An Evolutionary Approach to Strategic Planning
September 9, 2014
This is the time of year where many organizations re-look at the strategic plan and where the company and teams will focus their energy for the next 30/90/180 days. Gone are the days of a five year strategic plan, with the speed of change a strategy lasts only as long as the next technological advance or customer demand.
Which leads me to the ‘why’ of this blog post- when leaders come together to focus on the next phase of a strategic plan it is very useful to use an evolutionary approach. What does it mean to use an evolutionary approach to strategic planning?
Typically with strategic planning and as outlined in many books on the topic the focus is typically on taking a macro view of the business and using models and frameworks to determine where the business is now and then creating a pathway to where the business is going. Skills needed by successful leaders include strategic thinking and strategic conversations.
These are core elements to successful strategy AND there is a huge component that is often overlooked which is the human spirit element.
I have had great success in facilitating evolutionary strategy meetings where the focus is on the ‘why’ and the ‘purpose’ and ‘the emotional connection with customers’ aka building in the ‘human spirit factor’ and then building strategy from that foundation.
Too many times a strategic meeting or discussion is on the physical outcomes while completely bypassing the emotional realities of ‘why’ employees are engaged with a purpose or vision of a company and the ‘why’ customers feel compelled to do business with the company.
Strategy is best created when there is a balance of information from stakeholders such as employees and customers as well as creating an emotional connection to vision and purpose. An evolutionary strategic planning session asks different questions and focuses the lens on excitement and possibility of what could be created to ultimately change the world. This process can be done with any industry and in my experience creates superior results for the company.
A great example is a client of mine Omnitel who I have worked with to help with internal and external branding strategy. We spent an entire day and half on the ’emotions’ of the senior leaders in regards to the massive changes needed to elevate the brand and customer engagement. Once we were able to have clear dialogues on ‘why’ leaders were resisting the changes needed and ‘how’ all leaders could emotionally connect to the purpose – which is to engage the employees and the customers playfully with the brand – then the magic happened. Two of the senior leaders gave a wonderful video testimonial to this point.
The Starbucks purpose shown above is a great example of creating an emotional connection by unifying the very large ideal of ‘human spirit’ with the local. To inspire and nurture the human spirit is a HUGE calling and desire and then to make it local with one person, one cup and one neighborhood brings it all right to the heart. Employees can ‘feel’ this purpose and embody it while customers ‘feel’ the truth of that purpose each time he or she visits a local Starbucks.

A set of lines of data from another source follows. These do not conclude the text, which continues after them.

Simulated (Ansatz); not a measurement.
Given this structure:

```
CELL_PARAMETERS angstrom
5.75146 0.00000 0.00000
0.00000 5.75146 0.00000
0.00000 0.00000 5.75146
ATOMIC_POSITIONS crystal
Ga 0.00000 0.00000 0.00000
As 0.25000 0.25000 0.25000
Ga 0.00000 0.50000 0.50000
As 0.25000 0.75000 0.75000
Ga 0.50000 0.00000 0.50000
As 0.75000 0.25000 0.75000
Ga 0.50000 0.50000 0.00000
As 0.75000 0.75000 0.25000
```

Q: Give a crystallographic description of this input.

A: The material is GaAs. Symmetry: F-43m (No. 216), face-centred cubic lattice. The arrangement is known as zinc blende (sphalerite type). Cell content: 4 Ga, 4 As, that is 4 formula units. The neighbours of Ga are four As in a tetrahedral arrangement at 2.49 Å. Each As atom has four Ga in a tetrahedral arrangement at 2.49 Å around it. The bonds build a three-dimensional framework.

An evolutionary approach to strategic planning and thinking shifts the focus from ‘results and business’ to ‘making a difference while making business success’ and there is an energetic difference. Through the lens of ‘making a difference’ and ‘human spirit’ the strategic approach builds excitement and potential and this builds tremendous energy and momentum that helps to implement the action steps of the strategic focus and plan. Almost as if by magic.